Tuesday, April 16, 2013

Triple Monitors Guide

                   My personal setup.
  

Nvidia supports triple monitors with the name "Surround", opposed to AMD's "Eyefinity". I've used both with an AMD 7950 and Nvidia 670 graphics card. Let's start with the obvious differences.

AMD:

Newer AMD cards usually have ports like the image on the bottom.

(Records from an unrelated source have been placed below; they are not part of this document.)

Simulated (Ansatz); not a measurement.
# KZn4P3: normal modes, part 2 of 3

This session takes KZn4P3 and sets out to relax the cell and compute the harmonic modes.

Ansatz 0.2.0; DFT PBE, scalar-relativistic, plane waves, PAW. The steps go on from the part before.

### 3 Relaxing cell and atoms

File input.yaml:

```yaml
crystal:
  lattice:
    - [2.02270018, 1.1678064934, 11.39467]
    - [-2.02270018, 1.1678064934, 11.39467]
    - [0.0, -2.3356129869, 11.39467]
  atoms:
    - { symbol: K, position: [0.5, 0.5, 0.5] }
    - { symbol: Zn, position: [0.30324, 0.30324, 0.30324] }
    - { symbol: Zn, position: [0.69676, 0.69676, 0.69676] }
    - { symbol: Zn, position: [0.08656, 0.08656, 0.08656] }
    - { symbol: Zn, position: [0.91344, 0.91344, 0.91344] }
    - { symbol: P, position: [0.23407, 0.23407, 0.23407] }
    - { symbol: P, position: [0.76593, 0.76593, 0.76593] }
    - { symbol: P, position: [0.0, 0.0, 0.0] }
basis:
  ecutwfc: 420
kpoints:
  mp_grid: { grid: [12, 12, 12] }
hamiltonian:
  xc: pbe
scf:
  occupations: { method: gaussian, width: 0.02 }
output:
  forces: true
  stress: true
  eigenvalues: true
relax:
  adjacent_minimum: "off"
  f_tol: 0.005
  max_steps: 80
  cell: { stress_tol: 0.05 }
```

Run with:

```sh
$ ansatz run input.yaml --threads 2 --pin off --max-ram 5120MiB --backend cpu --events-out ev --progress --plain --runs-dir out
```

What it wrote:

Of course there are other port setups, but this is the most common with 7950's and some others in the 7000 series. 

Pros:
*You get to use an AMD card, which is usually cheaper than Nvidia for equal or only slightly less quality of comparable cards.
*Variety of ports for flexibility.
*AMD's great video control panel interface

Cons:
*Mixing the displayport with the DVI or HDMI (Which you HAVE to do in a triple setup) you WILL experience screen tearing, its literally impossible to avoid it because the differences in signals.
*Mini-displayport adapters are expensiveeeeeee!
*Eyefinity's warping of Win7

My Opinion:
The newer AMD cards that have Eyefinity are excellent products but I'd recommend you find a model that has only a combination of DVI and HDMI so you avoid screen tearing. Also, using Eyefinity on Windows 7, you're toolbar is stretched across the three screens, which I don't really like, but other people do. Overall, the newer AMD cards are a good buy for triple monitors, and you only 'need' one! Unlike previous generations that required cross-fire, these newer cards can run all 3 monitors on 1 card, like a champ.

Nvidia:

Newer Nvidia cards will usually have ports like this.
Again, there are other port setups, but this is a common setup at the moment.

Pros:
*Displayport isn't necessary, no screen tearing!
*"Surround" is more aesthetically pleasing, in my opinion 

Cons:
*Never liked Nvidia's video control panel
*More expensive cards for a questionable amount of performance improvement against their AMD counterpart.

My Opinion:
Nvidia is the Coca-Cola of the GPU world and AMD is the Shasta. They are excellent cards and Surround works great! Is it THAT much better than an AMD counterpart? In some ways yes and other ways no, but overall their quality is superior, if only slightly. And I just love their "Surround", it makes the windows toolbar stay in only the main screen, making everything look sleeker.

Conclusion:
This review probably seems a bit bias towards Nvidia, but I really have had both cards for extended periods of time and love them both. They can both run triple monitors, full settings on most games, like a beast. It'll really come down to your budget and it's a big decision so don't take it lightly!